Big vendors feeling their way
It’s interesting to see how IT household names are cautiously navigating their way into unfamiliar territory. EMC becomes the latest, after Oracle and Microsoft, to calibrate their Hadoop strategy in public.
Oracle announced its Big Data appliance last fall before it lined up its Hadoop distribution. Microsoft ditched its Dryad project built around its HPC Server. Now EMC has recalibrated its Hadoop strategy; when it first unveiled its Hadoop strategy last spring, the spotlight was on the MapR proprietary alternatives to the HDFS file system of Apache Hadoop. It’s interesting that vendor initial announcements have either been vague, or have been tweaked as they’ve waded into the market. For EMC’s shift, more about that below.
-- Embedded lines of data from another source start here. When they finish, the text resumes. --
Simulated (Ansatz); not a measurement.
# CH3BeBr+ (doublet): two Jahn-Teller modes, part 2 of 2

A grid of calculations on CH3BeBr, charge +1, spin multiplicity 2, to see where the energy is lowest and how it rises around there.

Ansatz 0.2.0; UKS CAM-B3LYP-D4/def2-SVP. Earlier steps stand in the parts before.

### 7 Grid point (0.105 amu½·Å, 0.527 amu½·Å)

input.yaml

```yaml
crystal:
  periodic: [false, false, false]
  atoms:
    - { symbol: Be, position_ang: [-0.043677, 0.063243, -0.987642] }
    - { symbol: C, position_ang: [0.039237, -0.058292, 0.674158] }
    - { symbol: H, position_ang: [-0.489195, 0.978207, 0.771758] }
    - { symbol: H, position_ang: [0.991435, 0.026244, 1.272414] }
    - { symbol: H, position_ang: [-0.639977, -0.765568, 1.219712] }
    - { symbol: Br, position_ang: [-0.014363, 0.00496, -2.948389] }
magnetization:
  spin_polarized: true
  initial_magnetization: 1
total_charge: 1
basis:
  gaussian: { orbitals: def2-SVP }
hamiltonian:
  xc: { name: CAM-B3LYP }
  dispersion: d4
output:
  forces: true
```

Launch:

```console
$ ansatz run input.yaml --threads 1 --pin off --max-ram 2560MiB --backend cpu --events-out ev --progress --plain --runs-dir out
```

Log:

For EMC, HDFS is the mainstream
MapR’s strategy (and IBM’s along with it, regarding GPFS) has prompted debate and concern in the Hadoop community about commercial vendors forking the technology. As we’ve ranted previously, Hadoop’s growth will be tied, not only to megaplatform vendors that support it, but the third party tools and solutions ecosystem that grows around it.
For such a thing to happen, ISVs and consulting firms need to have a common target to write against, and having forked versions of Hadoop won’t exactly grow large partner communities.
Regarding EMC, the original strategy was two Greenplum Hadoop editions: a Community Edition with a free Apache distro and an Enterprise Edition that bundled MapR, both under the Greenplum HD branding umbrella. At first blush, it looked like EMC was going to earn the bulk of its money from the proprietary side of the Hadoop business.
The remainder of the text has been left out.